Owning your home is one of your greatest achievements. It feels great and fulfilling—until you’ve got a leaky faucet. Or the paint all over your walls is peeling. Or the gutters are clogged.
Doing home maintenance and repairs can be daunting. But there isn’t a house with walls you never have to repaint or a roof that you never have to replace. And when your home is your biggest financial asset, maintaining it is a must. This is why you need to set aside money to take care of regular home maintenance and repairs. And no, it shouldn’t be your emergency fund, but a specific budget allocated for routine repairs and even unforeseen ones so you can keep your home in tiptop shape.

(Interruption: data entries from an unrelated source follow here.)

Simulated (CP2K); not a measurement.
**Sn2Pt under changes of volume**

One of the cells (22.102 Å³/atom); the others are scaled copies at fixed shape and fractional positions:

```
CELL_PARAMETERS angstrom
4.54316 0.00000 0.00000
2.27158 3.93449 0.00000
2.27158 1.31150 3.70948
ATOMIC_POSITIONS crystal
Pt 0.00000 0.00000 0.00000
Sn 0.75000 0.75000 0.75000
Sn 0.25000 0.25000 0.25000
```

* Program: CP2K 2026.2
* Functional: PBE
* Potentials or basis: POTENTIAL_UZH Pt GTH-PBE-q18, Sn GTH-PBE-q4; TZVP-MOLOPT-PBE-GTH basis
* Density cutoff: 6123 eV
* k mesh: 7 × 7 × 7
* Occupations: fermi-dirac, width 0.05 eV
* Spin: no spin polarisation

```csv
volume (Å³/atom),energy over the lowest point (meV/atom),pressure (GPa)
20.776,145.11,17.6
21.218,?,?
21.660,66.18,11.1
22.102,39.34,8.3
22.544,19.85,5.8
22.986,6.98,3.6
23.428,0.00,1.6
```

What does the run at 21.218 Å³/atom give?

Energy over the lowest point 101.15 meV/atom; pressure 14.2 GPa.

Figuring out how much money you will need to save for home maintenance is also crucial if you’re a first-time buyer. Maintenance and repair costs are some of the hidden expenses of buying a home—one thing you need to consider when figuring out how much mortgage you can afford.
Home maintenance is non-negotiable. You have to perform maintenance on your property in order to prevent deterioration and slow down its general wear and tear. On the other hand, a renovation or upgrade is being done to improve or change an aspect of your home.
Your home maintenance budget should be used primarily on routine upkeep, small repairs and fixes, and prevention of bigger problems. Examples of maintenance work include:
- mowing the lawn, treating grass, and pruning trees,
- fixing leaky faucets,
- cleaning out gutters and vents,
- replacing HVAC filters,
- cleaning the windows and siding,
- power-washing your deck or patio,
- cleaning your dryer ducts,
- repainting walls,
- inspecting your fire extinguishers,
- oiling door hinges, etc.
While larger projects such as remodeling a kitchen or a bathroom fall under home renovation, there are times when there might be some overlap. For example, if there’s a need to replace a leaky faucet, you’d be better off upgrading it to a nicer fixture when getting the job done.
So how much should you set aside for home maintenance? While we will discuss the factors that can impact your budget, later on, there are two most popular rules that you could follow when planning for maintenance costs.
First is the 1% rule, which says that you should set aside 1% of the purchase price of your home for ongoing maintenance. So if your home costs $300,000, you should budget $3,000 per year. However, this rule has its limitations since market conditions impact home prices. Not to mention that it doesn’t take into consideration the general condition of the property when you purchased it. This rule just gives you a safe estimate of how much you should have as maintenance savings.
Another popular rule is the square footage rule, where experts recommend to budget $1 per square foot, per year. It’s a practical estimate and slightly more consistent than the 1% rule since it’s directly related to the size of your home, and your square footage doesn’t change. This means if you live in a 3,000-square-foot home, your annual home maintenance budget would be $3,000. However, this rule also doesn’t take into account the many factors that could further affect your maintenance and repair budget.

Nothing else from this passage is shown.